Page MenuHomePhabricator

Improve Structured Data on Commons data models (and their documentation) as a basis for Lua Infobox templates
Open, Needs TriagePublic

Description

Since 2019 it is possible to add structured data to files on Wikimedia Commons. The Wikimedia Commons community has added structured data to many millions of files on Commons, using varying data models and conventions (i.e. ways to describe specific types of files, such as photos of buildings, of artworks, full scans of books, individual digitized illustrations from books...).

Some data modeling conventions are documented at https://commons.wikimedia.org/wiki/Commons:Structured_data/Modeling

Batch upload tools for Wikimedia Commons that add structured data, such as OpenRefine, can make uploading files easier by providing end users with widely adopted templates/schemas, presenting a selection of simple 'forms' with predefined fields which the end users need to fill in (e.g. the file's source, copyright status, creator).

Before the deployment of structured data on Commons (SDC), files were only described with plain text (Wikitext). With the arrival of SDC, there is now very often duplication of information in both Wikitext and structured data, with the risk of both 'buckets' of data and information going out of sync. In the past year, various Commons community members have worked on fully Lua-driven infobox templates for Wikimedia Commons that fully draw their data from SDC. For batch upload tools, it is also helpful to adopt exactly these (fully SDC-driven) infobox templates, as it simplifies the upload experience for the user and indeed avoids duplication. But more work is needed on both documentation, and further development of such templates.

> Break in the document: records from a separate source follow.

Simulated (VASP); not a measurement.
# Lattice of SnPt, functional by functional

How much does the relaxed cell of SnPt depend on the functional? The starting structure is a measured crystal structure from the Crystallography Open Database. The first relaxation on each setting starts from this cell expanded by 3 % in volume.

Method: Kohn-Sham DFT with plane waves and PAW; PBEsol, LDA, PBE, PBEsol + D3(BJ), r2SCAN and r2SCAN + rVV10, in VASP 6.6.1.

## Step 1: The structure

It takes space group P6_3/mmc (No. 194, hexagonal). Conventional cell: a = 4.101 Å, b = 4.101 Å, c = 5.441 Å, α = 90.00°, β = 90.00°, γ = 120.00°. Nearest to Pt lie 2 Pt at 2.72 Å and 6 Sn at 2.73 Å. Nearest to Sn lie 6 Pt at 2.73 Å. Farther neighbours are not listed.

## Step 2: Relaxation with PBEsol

Tasks for Wikimedia-Hackathon-2023 (and later) include:

  • Clean up https://commons.wikimedia.org/wiki/Commons:Structured_data/Modeling, with better indication of those broadly adopted templates that are suitable for widespread use
  • Create better on-wiki documentation for the fully Lua-driven information templates ("minimal Wikitext templates"?) which are broadly applicable / usable by many Commons users and by batch upload tools
  • Create and improve data modeling guidelines for those aspects of templates that are not well developed yet (e.g. copyright and licenses) and for types of files that don't have a "minimal Wikitext template" yet (examples: Specimen, creative works without Wikidata item)

This project is started on the occasion of the Wikimedia-Hackathon-2023 but will probably be continued after the hackathon as well.

Etherpad with more info, basic principles, tasks: https://etherpad.wikimedia.org/p/SDC-modeling-hackathon-2023

Event Timeline

This comment was removed by Spinster.

I will be joining the hackathon remotely on behalf of the Wikidocumentaries project. T329023

We are working on an MVP of media uploads with Wikidocumentaries from a third party repository (the case study will be done with finna.fi) to SDC. At the hackathon, I will be looking into mapping metadata between the repositories, Wikidocumentaries and SDC and testing tooling around that.

Some specs

  • We will focus on freely licensed images (eg. excluding maps, contemporary art, books, data items, moving image, 3D etc.) to keep the task simple.
  • We will make an attempt to utilize keywords that have been done with a controlled vocabulary (YSO) later during the project.
  • We work with the MVP, but are interested in more complex roundtripping scenarios.
  • We would be interested in a collaboration around API mapping. I will be testing if Postman can be a suitable tool.
  • We wish to adopt a commonly used wikitext template
  • Most of the media files are about creative works without a Wikidata item.
  • Most of the media files are about creative works without a Wikidata item.

Great minds think alike, I was just about to create a Phabricator ticket to figure out data modeling for this use case (a data model for this hasn't solidified yet).

Here it is: T337048: Discuss and agree on an SDC data modeling convention for the case where a Commons file depicts a creative work without Wikidata item

Thanks for participating in the Hackathon! We hope you had a great time.

  • If this task was being worked on and resolved at the Hackathon: Please change the task status to resolved via the Add Action...Change Status dropdown, and make sure that this task has a link to the public codebase.
  • If this task is still valid and should stay open: Please add another active project tag to this task, so others can find this task (as likely nobody in the future will look back at the Hackathon workboard when trying to find something they are interested in).
  • In case there is nothing else to do for this task, or nobody plans to work on this task anymore: Please set the task status to declined.

Thank you,
Phabricator housekeeping service